Artist friend Ibram Lassaw recorded the move in photographs, which show the house up on skids with a red truck preparing to pull it to its resting place. The little shed that became a guest house soon followed, eventually serving as a studio for Park. This moving and reusing of buildings was, at one time, much more common on the East End than it is today, and very much in keeping with the way the couple saw their relationship to the world.

“When looking at the property, it’s kind of important as it indicates what their basic attitudes were,” said artist Mike Solomon, the son of abstract expressionist pioneer Syd Solomon, who spent much of his youth visiting with Brooks and Park.

“Where they positioned the house was intentional,” he added. “It’s on a very long property, and most people would put the house closer to the street. But as the studios are spread throughout the property, there are big spaces in between, and they would have a long walk to work.”

They lived simply, perhaps due equally to economics and personal choice. They enjoyed dinners with their fellow artists, at times maybe having parties with 10 or more, but more likely smaller dinners with three or four other guests.

“They were really gentle, quiet people,” Solomon said. They were “enamored of the peace and calm” of Montauk, he said, and sought the same in Springs.

“They were social, but they were really centered,” he added. “They lived an extremely simple life, ate simply and didn’t have a lot of things.”

Indeed, photographs of the interior of the house show spare furnishings. There was a handful of pieces of modern furniture in the living room, a couple of slender chairs and a cot served as a couch.

The kitchen area from the house’s days in Montauk is a portrait of simple domesticity: a joyfully eclectic collection of coffee mugs and teacups, and plates and platters stacked along a half wall that separates the kitchen from the rest of the living area. For want of cupboards, pots and pans hung on hooks along the wall.

And to underscore the remoteness of the home, the handle of a hand pump at the sink — the sole source of fresh water — is just visible, curling up above the kitchen’s half wall.

For much of the time Brooks and Park were in residence in Springs — which was seasonally until an addition was made to the house in the early 1980s — the home lacked any winterizing, except for a wood-burning stove. In photos, it is clear there is no insulation in either the ceiling or the walls. Studs and beams are exposed, and the back of the clapboard sheathing is clearly visible.

But it was home, and it suited their nature, said Solomon. “The way they occupied their minds was centered in nature,” he said.

Perhaps the greatest evidence of that is in the logs that Park kept almost daily, year after year:

“Saw our first Hairy woodpecker at suet — hung 5 days ago,” she wrote in 1974.

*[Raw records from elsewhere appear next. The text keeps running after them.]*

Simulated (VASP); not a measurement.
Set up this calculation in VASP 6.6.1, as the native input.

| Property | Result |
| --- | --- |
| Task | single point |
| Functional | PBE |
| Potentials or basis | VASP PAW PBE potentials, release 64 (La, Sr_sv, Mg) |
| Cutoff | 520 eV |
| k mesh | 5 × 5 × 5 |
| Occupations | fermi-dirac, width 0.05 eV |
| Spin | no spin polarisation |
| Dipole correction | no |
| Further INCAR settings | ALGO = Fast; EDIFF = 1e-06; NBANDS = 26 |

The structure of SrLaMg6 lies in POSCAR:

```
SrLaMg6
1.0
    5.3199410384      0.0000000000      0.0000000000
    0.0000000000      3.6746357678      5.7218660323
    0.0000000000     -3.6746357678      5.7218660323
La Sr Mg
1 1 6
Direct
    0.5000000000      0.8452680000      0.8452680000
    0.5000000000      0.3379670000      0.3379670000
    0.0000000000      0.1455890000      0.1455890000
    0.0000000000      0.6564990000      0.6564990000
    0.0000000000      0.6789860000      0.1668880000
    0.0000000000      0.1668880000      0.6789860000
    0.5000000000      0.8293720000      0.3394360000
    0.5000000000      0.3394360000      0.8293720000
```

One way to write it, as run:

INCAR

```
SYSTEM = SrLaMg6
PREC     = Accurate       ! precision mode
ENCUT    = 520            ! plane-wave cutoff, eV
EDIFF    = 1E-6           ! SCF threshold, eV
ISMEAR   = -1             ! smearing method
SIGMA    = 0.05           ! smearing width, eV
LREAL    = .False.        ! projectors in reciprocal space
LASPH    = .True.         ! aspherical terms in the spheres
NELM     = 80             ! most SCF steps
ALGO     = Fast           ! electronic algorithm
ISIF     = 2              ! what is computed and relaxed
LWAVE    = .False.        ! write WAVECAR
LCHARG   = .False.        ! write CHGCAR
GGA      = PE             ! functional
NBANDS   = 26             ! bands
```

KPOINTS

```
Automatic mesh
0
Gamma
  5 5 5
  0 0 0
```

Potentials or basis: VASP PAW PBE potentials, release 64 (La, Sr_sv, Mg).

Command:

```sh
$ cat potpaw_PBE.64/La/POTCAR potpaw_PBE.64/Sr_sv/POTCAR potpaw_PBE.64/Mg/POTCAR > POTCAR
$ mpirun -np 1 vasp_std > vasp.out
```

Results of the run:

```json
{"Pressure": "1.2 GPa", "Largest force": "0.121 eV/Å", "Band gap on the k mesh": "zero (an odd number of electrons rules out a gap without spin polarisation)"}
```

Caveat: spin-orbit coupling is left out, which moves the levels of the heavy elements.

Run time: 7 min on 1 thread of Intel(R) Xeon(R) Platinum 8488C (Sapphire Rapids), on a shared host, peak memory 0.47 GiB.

In 1994: “Either a sharpshin or Merlin swooped in — birds scattered — he landed on wire for suet — only showed his back with black stripes on tail. Couldn’t see front.”

“Buck on studio road early, the 2 young deer on edge of lawn. Open shade and shutters all fled! Redhead chipping ice on rear bath again,” she wrote in 1999.

“Charlotte really loved walking around in nature,” observed Solomon. “Her studio was really the whole property in some way.”

In addition to a bedroom space in the house, Park did in fact have a formal studio — the little storage shed from Montauk — while Brooks painted largely in his studio in New York. Later, she moved into yet another older building shuttled onto the property.

For a few years after they settled onto Neck Path, the couple painted in the house they had moved there. Brooks’s first actual studio on the property was a building they sort of found on the side of the road. This was the former Wainscott Post Office — or at least a part of it.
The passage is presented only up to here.